John loved Auckland – most especially Ponsonby and with a passion. It was a place steeped in history where he felt he really belonged. Ponsonby provided a second life for him (or perhaps a third) and he lived it in full – to the end. As Cait said to me, John never had an old age.

From his writings in Ponsonby News I assumed John to be a man of the liberal left. It was only later I realised it was the same John Elliott who was a National MP for Whangarei back in the 1970s. This surprised me somewhat but as I grew to know him I realised that John had not fundamentally changed. Of course living in the most avant garde quarter of the biggest city in the country no doubt smoothed off some Northland rural edges – It was really the political world that had changed – especially with the advent of rogernomics and neoliberalism – which frankly John detested. The ground underneath him, everything, had shifted to the right. But John basically was still the same man. A man of the political centre. Moderate, independent in his inclinations, staunchly democratic, outspoken against injustice and bureaucratic arrogance, willing to interject loudly at public meetings when the bull dust he was hearing became intolerable – and always sympathetic to the underdog. A New Zealander of the old sort and just like the area he loved so much. I think of Wanganui Avenue where he lived – a man of special character.
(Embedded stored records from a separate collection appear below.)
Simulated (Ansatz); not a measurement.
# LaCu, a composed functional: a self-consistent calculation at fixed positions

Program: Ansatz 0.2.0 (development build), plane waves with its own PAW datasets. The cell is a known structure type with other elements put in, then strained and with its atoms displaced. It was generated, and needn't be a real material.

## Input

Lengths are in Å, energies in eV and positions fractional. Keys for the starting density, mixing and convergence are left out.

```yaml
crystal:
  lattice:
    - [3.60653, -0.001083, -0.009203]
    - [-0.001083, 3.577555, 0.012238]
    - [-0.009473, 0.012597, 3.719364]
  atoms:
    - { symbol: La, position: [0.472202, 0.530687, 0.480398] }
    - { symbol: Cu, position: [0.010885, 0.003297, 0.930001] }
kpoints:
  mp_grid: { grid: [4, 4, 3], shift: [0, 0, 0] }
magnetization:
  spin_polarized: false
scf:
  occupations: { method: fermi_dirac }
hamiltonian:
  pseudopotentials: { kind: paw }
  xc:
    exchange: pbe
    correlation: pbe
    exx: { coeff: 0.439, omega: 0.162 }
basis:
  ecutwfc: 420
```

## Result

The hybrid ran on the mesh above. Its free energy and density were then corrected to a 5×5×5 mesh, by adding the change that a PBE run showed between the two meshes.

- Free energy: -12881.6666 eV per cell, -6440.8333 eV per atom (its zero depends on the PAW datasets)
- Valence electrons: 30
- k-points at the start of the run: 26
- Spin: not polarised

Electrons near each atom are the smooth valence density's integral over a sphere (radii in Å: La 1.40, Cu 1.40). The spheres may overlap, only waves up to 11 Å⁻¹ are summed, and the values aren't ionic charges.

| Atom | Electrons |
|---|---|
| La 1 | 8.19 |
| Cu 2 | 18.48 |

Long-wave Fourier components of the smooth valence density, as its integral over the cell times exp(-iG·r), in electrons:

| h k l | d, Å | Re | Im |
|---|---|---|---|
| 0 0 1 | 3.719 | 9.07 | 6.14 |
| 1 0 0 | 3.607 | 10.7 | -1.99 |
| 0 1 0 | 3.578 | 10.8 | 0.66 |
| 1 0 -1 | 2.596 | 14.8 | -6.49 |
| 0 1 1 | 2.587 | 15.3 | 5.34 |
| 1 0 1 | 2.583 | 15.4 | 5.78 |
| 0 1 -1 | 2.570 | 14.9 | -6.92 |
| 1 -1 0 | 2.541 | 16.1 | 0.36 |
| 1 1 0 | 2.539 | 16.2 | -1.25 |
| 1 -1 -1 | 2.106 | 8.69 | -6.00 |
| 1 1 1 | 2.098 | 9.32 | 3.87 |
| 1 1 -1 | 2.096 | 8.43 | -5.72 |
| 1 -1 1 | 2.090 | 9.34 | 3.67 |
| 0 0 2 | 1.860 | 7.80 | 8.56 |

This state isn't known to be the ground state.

Local culture tends to stay around places and communities even while people come and go. The Ponsonby Grey Lynn he came to in the 1980s, was easy-going, creative, tolerant, and while it was in the process of gentrification there was still a large Pacific Island community, progressive, working class and traditionally left wing. John as a local historian and former parliamentarian was well aware that Ponsonby had been long represented (the electorate was called West Auckland) by the first Labour prime minister, the much revered Michael Joseph Savage. And of course Grey Lynn was for many years represented by the dynamic John A Lee. Another leading member of that first Labour government who can be rightly credited for the building of thousands of state houses, almost completely using New Zealand building material. A somewhat different situation to nowadays where the amount of politicians’ stated good intentions and hyperbole considerably exceeds the amount of actual houses built. 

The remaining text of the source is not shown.